Symbols and Answers
Meet R. Stephen Doan
Past grand master
Mason for 47 Years
California Masonic Foundation Board Member, “Let’s Write the Future” Campaign Chairman and Pace Setter Donor, Cornerstone Society Member, Hiram Award Recipient
Steve Doan is a lawyer by trade, and a teacher by instinct
He is one of the fraternity’s most thought-provoking lecturers, and a key organizer for educational events like the California Masonic Symposium.
One of his favorite themes is Masonic symbols, and how their meaning grows and evolves with each brother. “The power of a symbol is that you get from it what you need,” he says.
“What I was looking for at 21 is different from what I sought as grand master and different from my connections with Masonic symbols today. But the symbols always give you an answer. That’s why Freemasonry is such a powerful system.”
Steve traces his Masonic heritage at least as far back as a fourth great-grandfather, a Mason in New York in the early 1800s. That legacy sunk in when he made his own son a Mason at his and his father’s original lodge, Sunset Lodge No. 369 in Santa Monica. He found himself struggling to deliver the obligation and had to explain: It wasn’t the ritual that was giving him trouble. It was his emotions. “I’m obligating my son, and it’s the same obligation my fourth great-grandfather took,” he remembers.

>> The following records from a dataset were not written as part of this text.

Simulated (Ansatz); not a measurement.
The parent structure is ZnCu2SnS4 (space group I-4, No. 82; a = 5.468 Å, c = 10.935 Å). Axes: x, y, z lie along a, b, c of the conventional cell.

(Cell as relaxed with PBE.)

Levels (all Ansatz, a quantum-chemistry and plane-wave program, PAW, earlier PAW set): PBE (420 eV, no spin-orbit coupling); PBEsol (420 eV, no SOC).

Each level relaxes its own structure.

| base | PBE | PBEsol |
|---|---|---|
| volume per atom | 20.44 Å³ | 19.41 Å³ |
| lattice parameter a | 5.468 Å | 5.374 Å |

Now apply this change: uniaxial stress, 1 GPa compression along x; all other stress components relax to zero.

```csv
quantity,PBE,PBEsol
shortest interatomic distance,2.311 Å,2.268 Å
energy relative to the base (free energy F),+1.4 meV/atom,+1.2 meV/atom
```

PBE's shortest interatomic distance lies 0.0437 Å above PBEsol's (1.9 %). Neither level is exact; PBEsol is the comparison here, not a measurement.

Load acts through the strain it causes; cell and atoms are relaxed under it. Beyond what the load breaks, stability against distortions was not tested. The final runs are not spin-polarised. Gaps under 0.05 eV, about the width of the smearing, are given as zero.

As a member of the Grand Master’s Circle and Cornerstone Society, and as a Pace Setter donor of the “Let’s Write the Future” campaign, Steve is among the fraternity’s most consistent and generous donors.
“Giving makes you think about the wider world. It helps you see other people,” he says. “Go out and help others, and that’s how you help yourself. You’ll get love by helping to extend love.”
What’s a favorite memory from your year as grand master (1992-93)?
There are so many. One that comes to mind is a cornerstone ceremony we did for an elementary school. Every grade selected one student to come up and make a deposit, and I spontaneously decided to interview each of them, from the first grade on. I got down on my knees in my grand master’s regalia so we could talk face to face, and held the microphone up so that the crowd could hear the answers. As the saying goes, kids say the darndest things!
You’re constantly researching and teaching about Masonry. What’s a recent topic of interest?
Past Grand Master John Cooper and I gave a presentation last year at the Conference of Grand Masters about the liberal arts and sciences. I’d been reading about stonemasons in Scotland in the late 16th century, thinking about the community resources that went into their buildings, and the dukes and bishops who trusted them.
These masons did not have any formal education, but they had to be able to make difficult decisions, and to stand up and argue those decisions with conviction. They had to think of themselves as equal to the nobility. I think that’s why the stonemasons had their leadership study the liberal arts and sciences: That was the education the medieval dukes and bishops had. That’s why when we talk about the liberal arts and sciences, we talk about self-improvement. It’s about being self-reliant.
After 300 years, why do you think men are still drawn to Masonry?
We talk about concepts that have been important for a long time. We’re intergenerational. In a society that’s incredibly divided right now, the lodge is nonsectarian, and we don’t let politics in. That’s a tremendous draw. Finally, Freemasonry is a chance for connection.
A few years ago, I was traveling in Peru, visiting the Incan ruins around Cusco. Our guide pointed out a Masonic symbol, and I turned to him and asked “Are you a Mason?” He was a Fellow Craft. He had a member of his lodge pick me up and bring me to lodge. There I was, in a completely different culture, and I met somebody who was immediately a brother. That’s what makes this fraternity special.